Plumbers do turn up: on Monday morning I faced up to the fact that this house is disintegrating around me, and by lunchtime there was a plumber in the kitchen ripping out the kitchen sink and replacing taps and a glazier replacing a window broken about three months ago.
Books turn up too, eventually: a package containing copies of Ponge, Unfinished Ode to Mud, mailed to the US on 17 January at a cost of around £25, has just arrived at its destination.
Yesterday evening the Rack Press launched its new set of four pamphlets, including Christopher Reid’s Airs and Ditties of No Man’s Land, which is being set to music by Colin Matthews and will be performed at the the BBC Proms this summer. Christopher has recently published with Areté, CBe, Ondt & Gracehoper and Faber; he is leading his future bibliographer a merry dance. The other Rack Press pamphlets are by Roísín Tierney, Angela Topping and Nicholas Murray (‘a scathing verse broadside against the coalition government’).
The spring CBe books – Nancy Gaffield’s Tokaido Road and Jonathan Barrow’s The Queue – are printed, and will be available from the website in April. Nancy will be reading at the British Council in Tokyo on 9 April.
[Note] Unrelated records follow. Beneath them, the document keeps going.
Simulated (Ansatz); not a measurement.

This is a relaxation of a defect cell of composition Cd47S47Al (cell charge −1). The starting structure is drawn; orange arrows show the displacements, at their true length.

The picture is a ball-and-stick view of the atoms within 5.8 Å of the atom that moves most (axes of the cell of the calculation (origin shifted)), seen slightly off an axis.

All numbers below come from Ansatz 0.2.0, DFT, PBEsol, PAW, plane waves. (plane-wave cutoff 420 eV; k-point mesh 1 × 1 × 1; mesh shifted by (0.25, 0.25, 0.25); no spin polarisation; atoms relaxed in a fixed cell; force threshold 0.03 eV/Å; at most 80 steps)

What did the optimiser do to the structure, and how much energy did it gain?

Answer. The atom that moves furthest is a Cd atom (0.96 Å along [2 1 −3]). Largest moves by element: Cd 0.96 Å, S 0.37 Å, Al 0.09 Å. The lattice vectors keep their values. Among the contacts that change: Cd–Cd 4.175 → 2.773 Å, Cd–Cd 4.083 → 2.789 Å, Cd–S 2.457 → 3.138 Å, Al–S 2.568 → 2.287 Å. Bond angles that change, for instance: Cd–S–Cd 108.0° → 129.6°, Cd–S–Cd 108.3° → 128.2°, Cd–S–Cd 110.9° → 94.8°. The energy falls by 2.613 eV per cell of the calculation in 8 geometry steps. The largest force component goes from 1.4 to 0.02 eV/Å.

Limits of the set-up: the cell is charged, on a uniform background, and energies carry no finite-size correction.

The new Hammersmith & Fulham News has a piece on Days and Nights in W12 which goes some way towards clearing up the mystery of the single shoes on page 80: ‘The single shoe (often spotted on a bus shelter roof) is a west London street sign indicating a drug dealer is operating in the immediate area.’
In defiance, even denial of cuts and slashes, here are three new presses that will be publishing their first books this year: Notting Hill Editions, And Other Stories (mostly work in translation), Istros Books (translations from Eastern Europe). CBe will be typesetting for all three.